Monday, September 21, 2009

Kindergarten: the Great Equalizer

Everyone told me it would happen, and I thought it would, and it did... my baby started full time school. I still can't believe it's been five whole years since she was born in Hilton Head. Hard to believe we are in Iowa, but the school system is great here, and I have no complaints... at least I wish it were that easy.

Taking your baby to school and dropping her off for seven hours with someone you don't know, much less had a lengthy conversation with, is like walking blindfolded. Frustrating, terrifying, and made worse by the fact that the school wants to simply slam the door in your face so that you will drop them at the door and not say a word. Well, we all know I am not that kind of parent. Leaving my child all day, every day is like walking away without an arm, or a leg. I thought it would feel like my heart was breaking, and it did for a second. But once we got home it felt more like I had a limb missing. A month later I am still walking around the house confused as to what I am supposed to be doing. My whole world is completely thrown off, and now looks like a cockeyed version of the old life. 

I suppose you could say it is because I have "trained" my daughter to be my helper, my right arm. And she is, when she is here. But I think that would be the easy way out, because it is more than that.

She's weaning again, I think. This time it's not bittersweet. The first time I could still be with her and hold her in my arms when she cried. Now I don't even know if she cries at school or not. The only communication I have about her day is from her. Not that the teacher isn't communicative, she is- via email and when I see her. But there isn't that daily contact with the teacher when you pick your kid up from preschool, the small nuances that you pick up from the other kids as to whether they had a good day or not. The little things that help you get to know who is taking care of your kid while you're not there. Those are, well, non-existent when drop off is leaving your kid at the front door and pick up is chaos.

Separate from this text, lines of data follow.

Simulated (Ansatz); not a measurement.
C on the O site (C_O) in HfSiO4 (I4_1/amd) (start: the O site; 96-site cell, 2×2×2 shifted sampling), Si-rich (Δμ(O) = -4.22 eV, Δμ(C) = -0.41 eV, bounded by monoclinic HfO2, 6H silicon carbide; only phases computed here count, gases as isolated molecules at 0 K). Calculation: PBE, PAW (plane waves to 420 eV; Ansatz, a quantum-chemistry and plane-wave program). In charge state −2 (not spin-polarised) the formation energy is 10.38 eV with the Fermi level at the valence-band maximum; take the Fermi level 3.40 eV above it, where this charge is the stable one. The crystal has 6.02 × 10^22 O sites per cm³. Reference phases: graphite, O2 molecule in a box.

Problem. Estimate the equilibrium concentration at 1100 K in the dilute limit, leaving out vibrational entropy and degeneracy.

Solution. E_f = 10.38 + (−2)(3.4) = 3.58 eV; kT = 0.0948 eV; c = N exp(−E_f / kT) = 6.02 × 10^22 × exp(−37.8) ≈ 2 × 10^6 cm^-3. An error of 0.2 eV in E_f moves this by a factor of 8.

This time it's bitter. Nothing sweet about how I feel. Yes her teacher is trained to educate her. But does she know my kid the way I do? The way she clams up when another kid approaches her and she doesn't want to play, but can't say no? It's not her job to get to know just my kid, I get it. She has 24 five year olds to take care of, and attempt to educate. I just wish there was a little more... oh I don't know, nothing is really going to make it better.

I get it, all of it, the logical stuff. Learning to stand in line is for safety. It is easier for every kid in class to close their eyes at nap time and sleep. I just wish I felt like putting my kid in school was less like sending her to boot camp. Kindergarten should be more free play and curiosity. Instead they have breakthrough to literacy, math concepts, reading groups... whatever happened to being a five year old? No wonder kids are burned out on school by the time they are teenagers.

Don't get me wrong- I DON'T want to homeschool. I want her to be socialized. I just wish I didn't see her curiosity being methodically stamped out. More like stomped on. She has this wonderful curiosity about the world and that is how she's learned up until now, at home. We go exploring. We learn about life and the world through experiencing it. Free play has been an awesome way for her to learn about how to get along with peers. She's just quit asking the curious questions about everything, and that's unnerving. And the frustration and crying fits that come out of her some days after school really get to me.

That's the thing about Kindergarten, the thing I was getting to. It doesn't matter anymore if she was breastfed, or rode in a sling for the first year of her life, or co-sleeps, or whatever. It is irrelevant how she was parented up until now. All things are equal now, and she is being judged on her own. Are they going to say she is slow because she is so young? Is it really a big deal that she writes half of her letters backwards? What kind of labels are going to be slapped on her? I hate it, and I hate that I can't do anything about it.

Maybe if the whole attitude toward parents was more- welcoming maybe? It's as if the school is saying, "we don't want your input, just your money. We know what's best for your child (and you don't). We know how to best educate your child (and you don't). Trust us to do the right thing." Which would be fine if I had any faith in institutions who think they know what's best for my kids. Or if it didn't sound so damn condescending. It's a fact that kids do better in school when their parents are involved. I have to wonder if disrespect for parents doesn't trickle down by the time these kids are teenagers- if they're just reflecting the school's behavior.

I've already labeled myself the difficult parent anyway. Elle told me they were using hand sanitizer in the classroom before snack. There is a sink in the classroom. I went ballistic when she told me that, emailed the teacher, the nurse, and the principal. The nurse didn't understand why the teacher wasn't following protocol (there is NO policy in place), the principal didn't know anything about it, and the teacher started having the kids wash their hands before snack (even though it takes longer). In the light of swine flu hysteria, the very least they could do is have the kids wash their hands!

They did institute a policy, based on the verbiage I sent in. They put it in the school newsletter. I felt like an idiot for making such a big deal about it, but really? What would it take for a five year old to lick that stuff (which carries a poison control warning label) off their hand? Not much. I'm sure that won't be the last thing I will freak out about, and I'm sure the staff has been talking about it because Elle came home and repeated some snippets of conversation she overheard about me. Not pretty.

I think the other part of the problem is that many parents expect the school to raise their child. I expect no such thing. I am going to raise my child, thank you very much, with the school's help. I just hope this pain goes away at some point. I want to be there for her, and I can't be, and it hurts like hell.